A secure, distributed digital archive is currently preserving hundreds of thousands of historical documents to ensure that Palestinian heritage survives.
According to a report by the technology magazine Wired, the Palestinian Museum in Birzeit has expanded its digital archive to store more than half a million digital items, including identity documents, official records, letters, diaries, manuscripts, maps, photographs, and audio recordings. The goal is to protect these materials from physical destruction.
According to the report, the project uses distributed backups to replicate information across several secure server locations around the world. Project managers hope that this approach will preserve the data and maintain online access to it even if a local server or building is physically damaged.
The archive functions as a bilingual digital platform in Arabic and English, according to the report, and prioritizes documenting the everyday lives of ordinary citizens and the family histories of Palestinians in Israel and abroad.
According to Amer Shomali, director general of the Palestinian Museum, approximately 80% of Palestinian national collections have been looted, destroyed, or are under Israeli control. He claimed that during the first week of the war in Gaza in 2023, two art galleries, seven museums, two major archives in Gaza, and hundreds of archaeological sites were bombed.
According to a 2025 report by the Applied Research Institute–Jerusalem, a Palestinian non-governmental organization, Israel has taken control of at least 2,400 archaeological sites in the West Bank. As of last March, UNESCO, the United Nations Educational, Scientific and Cultural Organization, reported that 164 cultural heritage sites in Gaza had been damaged since October 2023, including historic buildings, religious sites, museums, and archaeological locations.
Protection Against Disappearance
The Palestinian Museum, which opened its doors in 2016, began developing its digital archive in 2018. The archive does not rely on a single physical location. The team, consisting of three members supported by a network of volunteers, collected materials directly from families, requesting their access and permission to scan old photographs, letters, and documents.

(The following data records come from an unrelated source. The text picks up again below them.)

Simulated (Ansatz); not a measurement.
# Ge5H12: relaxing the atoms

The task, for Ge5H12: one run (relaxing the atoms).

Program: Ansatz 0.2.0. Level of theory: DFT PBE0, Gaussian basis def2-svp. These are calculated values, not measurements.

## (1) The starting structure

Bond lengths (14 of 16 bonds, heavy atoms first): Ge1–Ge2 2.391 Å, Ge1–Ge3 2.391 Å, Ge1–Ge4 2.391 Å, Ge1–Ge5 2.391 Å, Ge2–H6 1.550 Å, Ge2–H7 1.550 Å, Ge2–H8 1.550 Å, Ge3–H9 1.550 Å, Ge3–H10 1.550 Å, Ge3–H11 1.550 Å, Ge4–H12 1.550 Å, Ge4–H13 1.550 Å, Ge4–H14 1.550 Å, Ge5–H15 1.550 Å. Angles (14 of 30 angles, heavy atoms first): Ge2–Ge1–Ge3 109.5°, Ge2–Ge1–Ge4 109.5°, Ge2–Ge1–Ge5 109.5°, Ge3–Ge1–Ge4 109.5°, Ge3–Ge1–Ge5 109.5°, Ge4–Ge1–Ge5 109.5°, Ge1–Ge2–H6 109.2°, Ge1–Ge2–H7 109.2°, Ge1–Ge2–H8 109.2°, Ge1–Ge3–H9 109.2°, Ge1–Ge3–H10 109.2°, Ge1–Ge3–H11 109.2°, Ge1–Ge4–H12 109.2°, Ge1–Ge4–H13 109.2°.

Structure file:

The result is an open-source platform containing more than 500,000 items. The archive has been replicated several times across the world, creating a distributed system capable of withstanding a cyberattack or physical attack. “We cannot protect the system from being hacked, but we can protect it from disappearing,” Shomali told Wired.
An “IKEA-Style Exhibition”
According to the report, the museum developed a kind of “exhibition in a box” or an “IKEA-style kit” that allows anyone to download the materials, print them, and organize exhibitions about Palestinian life anywhere in the world. The project has already been presented more than 260 times, from Japan to San Francisco, and has been translated into five languages. International artists and curators also use the archive in their own projects.
Mohammad Rabai, who oversees digitization processes, told the magazine that digitizing delicate documents requires specialized expertise: “Digitization is not focused only on creating a digital image, but also on preserving historical materials for future generations.”
“The digital archive is a way to protect our memory,” Shomali said. “Every scan, every backup, and every copy represents an attempt to ensure that Palestinian memory survives, even if the physical places where it is held do not survive.”
The poet Mahmoud Darwish wrote: “We who are capable of remembering are also capable of liberating ourselves.” The archive is an embodiment of that principle.